13. Cleveland Browns: Remaining Schedule Strength Value: JAX-1, @NE-11, CHI-5, @NYJ-5, @PIT-7 = 29 Total Schedule Strength

The Browns hopes and dreams continues to crash and burn with each new quarterback injury (or Jason Campbell drop-back). Brandon Weeden and the coming schedule probably won’t help matters.

12. Baltimore Ravens: Remaining Schedule Strength Value: PIT-5, MIN-1, @DET-7, NE-8, @CIN-8 = 29 Total Schedule Strength

The Ravens’ chances at the AFC North benefit from getting Pittsburgh and Cincy in the coming weeks. Of course, when you also pile on with Detroit and New England to make this somewhat of a brutal stretch.

11. San Francisco 49ers: Remaining Schedule Strength Value: STL-5, SEA-9, @TB-5, ATL-1, @ARI-9 = 29 Total Schedule Strength

San Fran must love staying home for St. Louis and Seattle — get Seattle away from the 12th man and Robert Quinn off his turf — while the visit to Arizona makes closing out a tall task.

10. Minnesota Vikings: Remaining Schedule Strength Value: CHI-5, @BAL-8, PHI-5, @CIN-8, DET-5 = 31 Total Schedule Strength

Minny’s season is already over and the No. 1 seed is certainly in the realm of possibility thanks to the remaining slate.

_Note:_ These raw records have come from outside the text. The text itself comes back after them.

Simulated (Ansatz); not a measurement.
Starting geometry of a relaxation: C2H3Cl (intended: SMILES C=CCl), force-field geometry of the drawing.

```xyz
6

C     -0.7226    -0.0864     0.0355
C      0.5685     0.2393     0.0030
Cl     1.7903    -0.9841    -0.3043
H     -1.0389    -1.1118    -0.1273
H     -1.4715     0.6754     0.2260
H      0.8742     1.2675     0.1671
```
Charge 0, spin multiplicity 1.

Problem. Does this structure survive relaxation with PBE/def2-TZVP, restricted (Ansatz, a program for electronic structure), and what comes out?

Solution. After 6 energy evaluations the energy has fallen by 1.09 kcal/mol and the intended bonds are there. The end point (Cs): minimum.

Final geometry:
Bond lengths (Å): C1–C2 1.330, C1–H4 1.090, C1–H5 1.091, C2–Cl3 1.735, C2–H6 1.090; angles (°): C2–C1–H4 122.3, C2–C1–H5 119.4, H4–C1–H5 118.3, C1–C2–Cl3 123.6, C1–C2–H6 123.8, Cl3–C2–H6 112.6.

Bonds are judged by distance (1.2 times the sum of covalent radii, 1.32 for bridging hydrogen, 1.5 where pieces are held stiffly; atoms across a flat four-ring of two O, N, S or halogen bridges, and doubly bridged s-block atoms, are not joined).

9. Houston Texans: Remaining Schedule Strength Value: NE-8, @JAX-3, @IND-7, DEN-8, @TEN-6 = 32 Total Schedule Strength

Houston provides a minor bump on the road for Tom Brady and Peyton Manning en route to the postseason.

8. Oakland Raiders: Remaining Schedule Strength Value: @DAL-7, @NYJ-5, KC-6, @SD-6, DEN-8 = 32 Total Schedule Strength

Matt McGloin has revived a Raiders squad that still holds a puncher’s chance at the playoffs. That path must cross their three division foes.

7. Pittsburgh Steelers: Remaining Schedule Strength Value: @BAL-8, MIA-4, CIN-6, @GB-11, CLE-3 = 32 Total Schedule Strength

Green Bay and Baltimore own two of three best home records since 2008 so that alone will boost the Steelers’ schedule strength. At least Ben Roethlisberger is relatively healthy for the stretch run this time.

6. Seattle Seahawks: Remaining Schedule Strength Value: NO-8, @SF-9, @NYG-5, ARI-6, STL-5 = 33 Total Schedule Strength

The Seahawks marched out to 10-1; closing out 4-1 against this quintet will be a comparable challenge.

5. Atlanta Falcons: Remaining Schedule Strength Value: @BUF-5, @GB-11, WAS-1, @SF-9, CAR-8 = 34 Total Schedule Strength

Matt Ryan might finally have Roddy White back, but thanks to the coming schedule things probably won’t get much easier in a lost year.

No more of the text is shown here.